That’s right, I said automatics. I don’t care if the brochure says it’s a dual clutch semi-automatic just like an F1-car, fact is, if there are two pedals it’s an automatic.

The ability to change gear in an instant by flicking a paddle does not make it manual. You wouldn’t boast about a 1984 VK Commodore with a 3-speed automatic being ‘semi-auto’, would you? But you can hold it in first or second gear and then click it into drive when you want. The only difference with modern cars is that they do it much faster and are often attached to an otherwise highly desirable car.

Some of the most satisfying parts of performance driving are based around using a manual gearbox. Whether it’s really nailing a shift or getting that heel-and-toe downshift just right, a rare occurrence for myself, I’ll admit, but I’ll take it over an auto any day. I seriously can’t understand how anybody could enjoy driving a car with a paddle shift transmission.

Manufacturers claim that these transmissions exist because the shift times are quicker and smoother than in a manual gearbox. Yes, this is obviously true, but are people really lapping their local racetracks so well that the old H-pattern is the only thing slowing down their lap times? Has anyone ever driven around thinking, “this is okay but the manual is really slowing me down here”? I can only assume that there’s not enough ‘real’ car enthusiasts left anymore.

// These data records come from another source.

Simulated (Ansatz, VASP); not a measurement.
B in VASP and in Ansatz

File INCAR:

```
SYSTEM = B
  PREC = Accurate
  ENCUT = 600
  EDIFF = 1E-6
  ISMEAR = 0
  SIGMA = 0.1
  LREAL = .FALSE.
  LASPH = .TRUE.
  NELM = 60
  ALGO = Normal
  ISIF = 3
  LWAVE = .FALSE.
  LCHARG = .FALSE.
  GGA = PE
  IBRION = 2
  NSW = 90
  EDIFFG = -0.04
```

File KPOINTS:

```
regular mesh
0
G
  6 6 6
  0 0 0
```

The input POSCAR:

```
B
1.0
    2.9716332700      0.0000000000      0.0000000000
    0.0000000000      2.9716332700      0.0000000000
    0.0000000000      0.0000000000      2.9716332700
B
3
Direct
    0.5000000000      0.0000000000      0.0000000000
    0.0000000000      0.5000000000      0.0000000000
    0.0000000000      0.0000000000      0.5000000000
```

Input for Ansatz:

The market is catering to people who see cars as an ego extension instead of something to be enjoyed and cherished. These semi-automatic, clutchless manual and automated manual transmissions are popular because it means people can drive around town in their flash new Supercar and leave it in ‘D’ and then brag about their faster-than-possible shift times and how quick a professional racing driver can hustle their car around the Nurburgring.

Adding to this mindset is the large percentage of the motoring media who support this dumbing down of driving, namely the ever popular Top Gear. I’ll never forget how mad I got watching James May and his talent-free approach to driving a Lamborghini Countach. Or when Jeremy Clarkson was too scared to have a proper go at the manual Porsche GT2, instead opting for an automatic Lambothini Gallardo. It’s not the car’s fault that these guys don’t like real driving!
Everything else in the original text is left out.